Higher-income youth employed more than lower-income: study
High school senior Matthew Jackson, center, listens to Hilton job recruiter Mellisa Sterling, right, during the Opportunity Fair and Forum employment event in Dallas, Friday, May 19, 2017. (AP Photo/LM Otero)
DURHAM, N.H. -- Teenagers from higher-income families are more likely to hold jobs than those from lower-income households, according to University of New Hampshire research that suggests employment itself has become an extracurricular activity.
The university's Carsey School of Public Policy examined the latest numbers from the National Survey of Children's Health, which collects data on about 95,600 children ages 17 years and younger every four to five years. For the report released Tuesday, data was analyzed on about 35,000 children ages 12 to 18.
According to the survey, higher-income youths are twice as likely to be employed as their lower-income peers, a finding that researcher Sarah Leonard said was perhaps surprising since one might expect lower-income youth to have higher employment rates. She said that could suggest that after-school jobs have become a form of extracurricular activity.
"This possibility could explain why rural youth are more likely to work -- if fewer traditional extracurricular opportunities are available in rural areas, employment may serve as a replacement," she said.
Higher-income youth are one-and-a-half times as likely to participate in extracurricular activities, defined as school-based or extramural activities that aren't required by schools or eligible for school credit, including sports, clubs and other structured activity. The reasons for the disparities are unclear, Leonard said, but it's possible that financial costs, eligibility for and availability of activities could be factors. For example, many schools require students to maintain minimum grade point averages to participate in extracurricular activities.
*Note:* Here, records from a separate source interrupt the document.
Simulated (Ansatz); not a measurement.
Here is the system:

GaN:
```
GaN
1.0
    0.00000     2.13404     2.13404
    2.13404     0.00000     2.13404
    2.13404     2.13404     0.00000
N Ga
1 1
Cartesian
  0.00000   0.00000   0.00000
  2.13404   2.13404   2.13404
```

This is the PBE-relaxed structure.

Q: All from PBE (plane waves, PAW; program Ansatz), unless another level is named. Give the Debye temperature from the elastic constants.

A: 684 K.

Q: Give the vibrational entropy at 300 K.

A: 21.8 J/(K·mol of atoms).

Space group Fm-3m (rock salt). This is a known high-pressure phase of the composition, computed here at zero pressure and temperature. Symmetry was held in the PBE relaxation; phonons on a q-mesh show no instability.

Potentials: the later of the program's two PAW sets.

"If low-income youth have lower academic achievement, as some research shows, their opportunity to participate in school-based extracurricular activities will be diminished," Leonard wrote. "In turn, since extracurricular participation is linked to better grades, decreased participation could also lead to poorer academic achievement."
She suggests policy makers and school systems consider changing their eligibility requirements for school-based activities and making participation in such activities more affordable and accessible. She said colleges and universities should also reconsider admissions policies that are heavily influenced by extracurricular involvement.